Hegic Long-Term Pools (HLTPs): Year 1 Parameters (Live Now).

Hegic
Hegic
Published in
11 min readAug 12, 2021

HLTPs as a New Liquidity Providers Incentivization Primitive With No Dependencies on the Protocol’s Native Asset Rewards Distribution

Abstract

The Hegic long-term pools (HLTPs) is a new incentivization primitive used for rewarding the liquidity providers long-term participation in the protocol which is based solely on the cash flows generated by the protocol.

The HLTPs model is not a native asset-based incentivization mechanism. It doesn’t depend on the protocol’s ability for a continuous distribution of the rewards denominated in the protocol’s asset. This is not a new $HEGIC liquidity mining program but a brand new incentivization primitive per se.

The Hegic long-term pools (HLTPs) are expected to work in such a way:

I. After a fixed period of time (e.g. every 1st day of the month), the total premium rate (the amount paid to the liquidity providers by the options buyers) decreases for a fixed value (e.g. from 100% to 95% in the 1st month).

II. This share (5%) of the total premium — the difference between the previous one and the new premium rate — is then redirected to the Hegic long-term pools (HLTPs) contracts that are holding these funds (the future rewards).

In the example above, 5% of the premium will start to be redirected to the Hegic long-term pools starting the 1st day of the month (e.g. September, 1).

If the total gross premiums generated by the protocol during this month will be $10M, then $500K (5%) will be distributed to the Hegic long-term pools.

III. The period for the ongoing HLTPs should be fixed (e.g. 12 months). After this period is finished, 100% of the rewards accumulated in the Hegic long-term pools will be distributed among the liquidity providers who have deposited liquidity and haven’t made any withdrawals during the whole period.
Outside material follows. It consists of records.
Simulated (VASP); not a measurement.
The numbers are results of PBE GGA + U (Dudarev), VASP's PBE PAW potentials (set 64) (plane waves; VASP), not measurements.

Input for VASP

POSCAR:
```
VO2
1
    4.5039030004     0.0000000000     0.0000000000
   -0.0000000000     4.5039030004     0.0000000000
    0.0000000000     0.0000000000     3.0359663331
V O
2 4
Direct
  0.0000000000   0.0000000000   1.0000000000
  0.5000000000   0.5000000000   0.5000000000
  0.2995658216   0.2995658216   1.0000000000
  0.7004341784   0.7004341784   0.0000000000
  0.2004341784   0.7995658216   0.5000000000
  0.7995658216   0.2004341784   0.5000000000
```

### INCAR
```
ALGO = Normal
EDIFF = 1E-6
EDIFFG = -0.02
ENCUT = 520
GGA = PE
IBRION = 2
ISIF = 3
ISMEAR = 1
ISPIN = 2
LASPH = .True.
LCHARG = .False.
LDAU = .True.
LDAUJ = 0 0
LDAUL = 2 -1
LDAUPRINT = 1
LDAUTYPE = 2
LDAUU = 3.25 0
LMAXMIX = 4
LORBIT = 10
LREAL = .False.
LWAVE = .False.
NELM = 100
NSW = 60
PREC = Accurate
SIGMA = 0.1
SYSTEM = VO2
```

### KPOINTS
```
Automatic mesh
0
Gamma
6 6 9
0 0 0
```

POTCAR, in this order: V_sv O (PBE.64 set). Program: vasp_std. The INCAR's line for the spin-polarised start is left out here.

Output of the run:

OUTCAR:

Note that the rewards in the long-term pools have no downside exposure on selling options. Thus, these funds can be considered as a long-term capital buffer for LPs that is automatically removed from the risk zone (selling options) and put into the “risk-free” zone (HLTPs) for the future distribution.

HLTPs Assumptions & Conditions

Read this part carefully if you are planning to participate in the HLTPs.

● The total premium rate is gradually decreasing monthly

● The Hegic long-term pools rate is gradually increasing monthly

● The share of the total premium is redirected to the HLTPs

● The share of the premium that is redirected to the HLTPs has no downside risk on selling options (acts as a buffer to be received in the future)

● The earlier liquidity is deposited, the higher the share in the HLTPs

● The earlier liquidity is deposited, the higher the gross premiums to be earned as the highest premium rates will be in the first months

● With the growing size of liquidity allocated in the pools, the protocol will be generating more value in the gross premiums monthly

● With the growing size of liquidity allocated in the pools, the protocol will be generating and redirecting more premiums to the HLTPs monthly

● Liquidity providers who have deposited liquidity and haven’t made a single withdrawal till a certain date, will be eligible for receiving a share of all the rewards accumulated in the HLTPs during the whole period

● There are no additional lock-ups of liquidity for those who are planning to hold their liquidity in the pools for the whole period without withdrawals

● Any withdrawal from the liquidity pool (even a partial one) would lead to losing all the future rewards that could have been received otherwise

● If any withdrawals will be made, the other liquidity providers’ (who are still holding their liquidity in the pools) shares in the HLTPs will increase

HLTPs Parameters: Year 1

The parameters below are REAL AND LIVE NOW. The ongoing HLTPs Year 1 will last from August 10, 2021 till August 10, 2022. Study them carefully.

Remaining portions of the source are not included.